Words by Tony Topping | Published 06.05.2026

A few years ago I enjoyed a volunteer role at the National Football Museum in Manchester for a couple of hours a week; it’s something I may return to one day. There are some fascinating artefacts in the museum and every one of them as a story behind them.

This story features one of those items - the 1966 World Cup Trophy.

As we all know, the 1966 World Cup was a triumph for the host nation and it heralded a new era for the England football team. Just so happened it was an era of winning bugger all ever again. The Jules Rimet Trophy (Originally the Victory Trophy) was a thing of beauty unlike the ugly leg of Serrano ham they win nowadays.

Prior to the 1966 event the English FA asked FIFA if they could make a replica of the World Cup. FIFA said no, but this was the English so they went and had one made anyway.

The man responsible for creating the replica was the jeweller, George Bird. He fashioned an exact copy to be used in exhibitions instead of the real World Cup which was stolen four months before the tournament but fortunately found by a dog called Pickles.
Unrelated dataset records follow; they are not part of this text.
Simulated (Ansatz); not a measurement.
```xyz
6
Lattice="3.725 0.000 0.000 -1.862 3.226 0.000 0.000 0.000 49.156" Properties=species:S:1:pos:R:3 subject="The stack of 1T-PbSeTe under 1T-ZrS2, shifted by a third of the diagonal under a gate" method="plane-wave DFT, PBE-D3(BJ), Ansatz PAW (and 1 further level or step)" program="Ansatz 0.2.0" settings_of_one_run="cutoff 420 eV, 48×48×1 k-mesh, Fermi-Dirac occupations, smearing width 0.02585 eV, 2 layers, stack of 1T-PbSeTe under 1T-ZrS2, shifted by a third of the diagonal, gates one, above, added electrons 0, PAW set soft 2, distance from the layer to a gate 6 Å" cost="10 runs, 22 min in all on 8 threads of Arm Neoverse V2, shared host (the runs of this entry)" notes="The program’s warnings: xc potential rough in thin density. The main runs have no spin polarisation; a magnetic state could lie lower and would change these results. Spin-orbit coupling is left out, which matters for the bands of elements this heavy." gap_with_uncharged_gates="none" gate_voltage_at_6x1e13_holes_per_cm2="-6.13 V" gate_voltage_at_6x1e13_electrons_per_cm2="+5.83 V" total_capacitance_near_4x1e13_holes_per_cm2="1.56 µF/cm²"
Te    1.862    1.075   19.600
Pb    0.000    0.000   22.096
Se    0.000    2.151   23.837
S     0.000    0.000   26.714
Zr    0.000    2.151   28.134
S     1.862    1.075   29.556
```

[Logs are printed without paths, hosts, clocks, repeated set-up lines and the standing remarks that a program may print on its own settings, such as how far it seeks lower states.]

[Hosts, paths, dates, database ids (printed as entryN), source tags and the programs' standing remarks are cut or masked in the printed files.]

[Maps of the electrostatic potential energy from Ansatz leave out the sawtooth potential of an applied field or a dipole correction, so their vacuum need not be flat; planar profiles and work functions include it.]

The trophy had been on display at a Gibbons Stamp exhibition alongside stamps worth ten times more than what the World Cup was valued at. Security at the event could be best described as “lax”; in fact it was at “It’ll be reet” level with one guard reportedly in his seventies.

The petty thief Edward Bletchley was jailed for two years after a gang of kids captured him in a thrilling chase across the rooftops of London. That last bit may not be true but it would have been more fitting. Bletchley always insisted he was just the middle man for a crime kingpin known as “The Pole”.

Pickles the dog, who recovered the World Cup trophy.
Photo Credit: Rex Features

Pickles the dog found long-lasting fame and even appeared in a film “The Spy with the Cold Nose” alongside Eric Sykes and June Whitfield. The owner of Pickles, Mr David Corbett, was rewarded £3000 and he used the money to buy a new house in Surrey. Pickles was awarded the silver medal by the National Canine Defence League (I often wonder what you had to do to get the Gold Medal) and he also won a year’s supply of dog food from Spillers.

Sadly, I don’t think Pickles ever got to eat the last tin of that dog food. He was strangled by his choke chain which caught on a tree branch whilst chasing a cat. Pickles was buried in Mr Corbett’s garden where he remains to this day with a little plaque commemorating his place in football folklore.

But what happened to the replica World Cup, and why was it made? Some people say it was made before the trophy was stolen to put in exhibitions instead of the real one. Others say it was made after the genuine one was stolen.

So, was the FA going to present the replica to the World Cup-winning side and say it was the real one? I wouldn’t have been surprised if they had done to save embarrassment.

The fact is that when England left the field that glorious day and returned to the dressing room, the real trophy was never seen again until the next World Cup in Brazil.

None of the England players knew that the trophy they proudly showed to the nation was the replica one. A policeman went into the England dressing room with the replica and took the real one from the exhausted Nobby Stiles who was prone on a bench and placed the fake one into his hand.

Police display the Jules Rimet trophy to the press in London following its discovery by Pickles.
Photo Credit: Rex Features

The genuine World Cup was then placed in a safe and never shown to the public. Every photograph you see of the cup from the moment the players left the field is of the replica one. Only a handful of people knew this act of subterfuge and all were sworn to secrecy.

In 1970, Brazil won the cup for the third time and were allowed to keep the trophy. Sadly the cup was stolen yet again in 1983 from the Brazil Football Federation headquarters in Rio de Janeiro and was never seen again. It was widely believed to have been melted down but the thieves would have had a shock; the trophy was gold-plated silver, not solid gold as most people thought.

The replica cup lay under George Bird’s bed wrapped up in an old cloth and even survived two burglaries at the house, and there it remained until George passed away in 1995. Clearing his home after his death, his family found the parcel and were amazed when the cloth fell away to reveal the golden figure of the World Cup!

They put the trophy up for auction at Sotherby’s and it was listed as a replica. The family hoped it would sell for around £10,000. That modest figure was surpassed easily and it was eventually bought by a mystery bidder for £254,500!

The mystery bidder turned out to be FIFA under the orders of Secretary Sepp Blatter to win the auction no matter the cost. FIFA couldn’t risk the chance that this was the real World Cup, stolen in 1983. But when they examined the cup it proved to be made of bronze with a gold exterior. They donated the cup to The National Football Museum where it can be seen to this day.

It’s thought that there could be up to five fake World Cups doing the rounds. At the 1954 World Cup people remarked that the trophy looked different from its predecessor in 1950.

It’s possible we will never find out the real story, but God bless old Pickles.

Memorial to Pickles the dog in his owner's back garden.